U.K. stocks dropped, posting the biggest weekly decline since June, amid a slump in emerging-market currencies.
Aberdeen Asset Management Plc, Scotland’s largest money manager, lost 5.7 percent after Morgan Stanley downgraded the shares. Standard Chartered Plc and HSBC Holdings Plc each dropped at least 2 percent as a gauge of banking stocks in the Stoxx Europe 600 Index retreated the most since August.
The FTSE 100 fell 109.54 points, or 1.6 percent, to 6,663.74 at the close of trading in London, bringing its drop for the week to 2.4 percent after two consecutive weekly gains. The broader FTSE All-Share Index lost 1.6 percent today, and Ireland’s ISEQ Index declined 2.1 percent.

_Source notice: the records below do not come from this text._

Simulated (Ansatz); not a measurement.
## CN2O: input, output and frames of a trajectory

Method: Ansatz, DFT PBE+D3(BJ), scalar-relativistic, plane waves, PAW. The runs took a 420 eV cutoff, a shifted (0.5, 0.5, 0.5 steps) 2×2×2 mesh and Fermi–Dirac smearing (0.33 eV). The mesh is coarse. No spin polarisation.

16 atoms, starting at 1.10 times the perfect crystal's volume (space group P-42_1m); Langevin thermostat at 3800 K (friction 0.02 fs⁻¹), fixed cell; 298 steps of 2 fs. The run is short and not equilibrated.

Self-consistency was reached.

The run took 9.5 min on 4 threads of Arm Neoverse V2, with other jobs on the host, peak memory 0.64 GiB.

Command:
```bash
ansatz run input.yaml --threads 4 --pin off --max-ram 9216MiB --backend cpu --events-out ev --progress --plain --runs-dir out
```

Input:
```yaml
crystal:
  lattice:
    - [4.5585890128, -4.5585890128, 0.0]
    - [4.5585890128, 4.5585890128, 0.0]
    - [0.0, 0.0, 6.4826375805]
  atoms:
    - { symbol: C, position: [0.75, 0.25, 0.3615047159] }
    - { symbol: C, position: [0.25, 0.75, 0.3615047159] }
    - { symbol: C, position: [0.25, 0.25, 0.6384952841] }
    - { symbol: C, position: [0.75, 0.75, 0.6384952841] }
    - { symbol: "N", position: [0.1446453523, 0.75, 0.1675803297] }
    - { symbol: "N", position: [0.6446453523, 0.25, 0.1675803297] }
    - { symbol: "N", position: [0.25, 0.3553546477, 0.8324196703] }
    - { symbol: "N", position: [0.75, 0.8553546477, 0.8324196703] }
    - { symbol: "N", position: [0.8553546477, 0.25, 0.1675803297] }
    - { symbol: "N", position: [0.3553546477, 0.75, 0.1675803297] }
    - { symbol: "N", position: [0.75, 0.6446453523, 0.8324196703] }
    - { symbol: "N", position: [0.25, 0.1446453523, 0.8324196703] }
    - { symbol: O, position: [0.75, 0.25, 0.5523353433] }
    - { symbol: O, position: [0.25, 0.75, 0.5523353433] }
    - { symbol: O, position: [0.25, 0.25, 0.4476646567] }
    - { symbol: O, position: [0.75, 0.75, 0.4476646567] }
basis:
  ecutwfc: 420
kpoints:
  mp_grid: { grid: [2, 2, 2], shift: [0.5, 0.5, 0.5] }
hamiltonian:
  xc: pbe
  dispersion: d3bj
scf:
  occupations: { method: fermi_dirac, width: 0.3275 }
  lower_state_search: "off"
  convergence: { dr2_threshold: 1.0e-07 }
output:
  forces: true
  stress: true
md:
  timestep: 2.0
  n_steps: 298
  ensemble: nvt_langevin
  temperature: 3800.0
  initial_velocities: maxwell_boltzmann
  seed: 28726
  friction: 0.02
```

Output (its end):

“International factors are impacting on the U.K. market as we see a renewed rout across emerging economies,” Jeremy Batstone-Carr, head of research at Charles Stanley & Co. in London, said in a telephone interview. “Investors look to be taking some risk off the table.”
The FTSE 100 rallied 14 percent last year, with its valuation reaching a four-year high. The gauge trades at 13 times the projected earnings of its members, compared with the five-year average of 11.5, according to data compiled by Bloomberg. The FTSE 100 ended 2013 with a valuation of 14.1.
“Equity markets have performed fantastically well in the weeks surrounding the turn of the year,” Marc Kimsey, a trader at Accendo Markets Ltd. in London, wrote in an e-mail. “This latest contraction and subsequent profit-taking should be welcomed as an opportunity to take advantage of discounted prices.”
Aberdeen dropped 5.7 percent to 397.3 pence after Morgan Stanley downgraded the shares to underweight from equal weight, meaning investors should sell the stock. The brokerage cited worsening fund performance and challenging emerging-market fundamentals. The MSCI Emerging Markets Index lost 1.4 percent today, heading for its biggest weekly loss since November.
Standard Chartered, which got almost three-quarters of its earnings from Asia in 2012, retreated 2.6 percent to 1,309.5 pence. HSBC, Europe’s biggest bank by market value, fell 2 percent to 645.9 pence.
Fresnillo Plc, a producer of gold and silver, advanced 1.5 percent to 792 pence. Randgold Resources Ltd. climbed 1.1 percent to 4,233 pence. Gold futures headed for the longest run of weekly gains since September 2012.